10 min read

On-Device AI for Enterprise: Architecture and Security Model

Enterprise AI doesn't have to mean cloud AI. On-device architectures offer stronger security, simpler compliance, and genuine data sovereignty. Here's the full technical picture.


Enterprise AI has a location problem

Most enterprise AI solutions follow a simple pattern: your data goes to their cloud, their models process it, results come back. For the vendor, this is ideal -- centralized infrastructure, predictable scaling, maximum control. For the enterprise, it's a trade-off they've accepted as inevitable.

But it's not inevitable. The hardware in a modern enterprise laptop -- fast SSDs, multi-core CPUs, 16-32GB of RAM -- is more than capable of running document parsing, text extraction, and workflow orchestration. The language model inference, which does require significant compute, can be accessed via API without sending raw files. The piece that was missing was the software layer to orchestrate this.

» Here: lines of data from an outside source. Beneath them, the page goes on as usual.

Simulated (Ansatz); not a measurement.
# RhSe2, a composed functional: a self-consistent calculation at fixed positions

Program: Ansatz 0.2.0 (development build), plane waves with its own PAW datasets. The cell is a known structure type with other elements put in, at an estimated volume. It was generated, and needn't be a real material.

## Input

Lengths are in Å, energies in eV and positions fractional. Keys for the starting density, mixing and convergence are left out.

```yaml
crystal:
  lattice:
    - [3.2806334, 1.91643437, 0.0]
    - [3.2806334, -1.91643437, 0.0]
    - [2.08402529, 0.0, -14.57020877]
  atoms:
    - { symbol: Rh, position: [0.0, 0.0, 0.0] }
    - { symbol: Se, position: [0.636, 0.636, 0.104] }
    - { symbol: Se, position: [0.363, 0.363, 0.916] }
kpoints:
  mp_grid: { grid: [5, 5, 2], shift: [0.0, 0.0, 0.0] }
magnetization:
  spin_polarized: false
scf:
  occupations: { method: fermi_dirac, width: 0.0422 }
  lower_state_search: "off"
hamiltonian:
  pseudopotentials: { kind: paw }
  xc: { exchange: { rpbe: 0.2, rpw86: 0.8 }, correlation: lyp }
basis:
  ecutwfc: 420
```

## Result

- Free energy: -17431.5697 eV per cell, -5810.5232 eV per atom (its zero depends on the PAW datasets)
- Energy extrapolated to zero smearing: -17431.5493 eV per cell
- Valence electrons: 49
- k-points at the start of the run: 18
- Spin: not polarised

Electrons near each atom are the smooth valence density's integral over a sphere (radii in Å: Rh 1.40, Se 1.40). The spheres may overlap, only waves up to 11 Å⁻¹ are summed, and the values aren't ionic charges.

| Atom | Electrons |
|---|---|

On-device AI is the architecture where the agent runtime, file processing, and tool execution happen on the endpoint device. The cloud is used for model inference, not file storage. This post covers the architecture, security model, and enterprise implications in detail.

Architecture layers

An on-device AI system for document processing has four layers:

Layer 1: Local file access

The agent reads files directly from the local file system. No upload, no sync, no staging area. PDFs, DOCX files, XLSX spreadsheets, images -- whatever is in the project folder is accessible immediately.

This layer uses format-specific parsers. A PDF parser handles text extraction, layout analysis, and table reconstruction. A DOCX parser unpacks the OOXML archive and extracts semantic content (paragraphs, headings, lists, tables). An XLSX parser reads cell values, shared strings, and structure.

In docrew, these parsers are written in Rust and compiled into the application binary. There's no dependency on external libraries, Python environments, or system-installed tools. The parsing capability is self-contained.

Layer 2: Agent runtime

The agent runtime is the orchestration layer. It receives a user task ("extract all payment terms from these contracts"), plans the execution steps, and coordinates tools to accomplish the goal.

The runtime manages:

  • Session state: What's been done, what's pending, what the user asked for
  • Tool selection: Which tool to use for each step (file read, text extraction, code execution, model call)
  • Context management: What information the model needs for the next step
  • Error recovery: What to do when a step fails
  • Safety limits: Maximum tool calls, cost ceilings, loop detection

docrew's agent runtime is a Rust binary compiled into the Tauri desktop application. It's not a separate server process. It's not a container. It's native code running as part of the application, with the same lifecycle and security context.

Layer 3: Sandboxed execution

When the agent needs to process data -- run calculations, transform formats, generate reports -- it writes code (typically Python) and executes it in an OS-level sandbox.

The sandbox is the critical security boundary for enterprise deployment. It restricts what the executed code can do:

  • File access: Limited to the project folder. Cannot read files outside the workspace.
  • Network access: Disabled by default. Executed code cannot make network calls.
  • System access: Cannot modify system files, install software, or access other applications.
  • Process isolation: Runs as a restricted subprocess with minimal privileges.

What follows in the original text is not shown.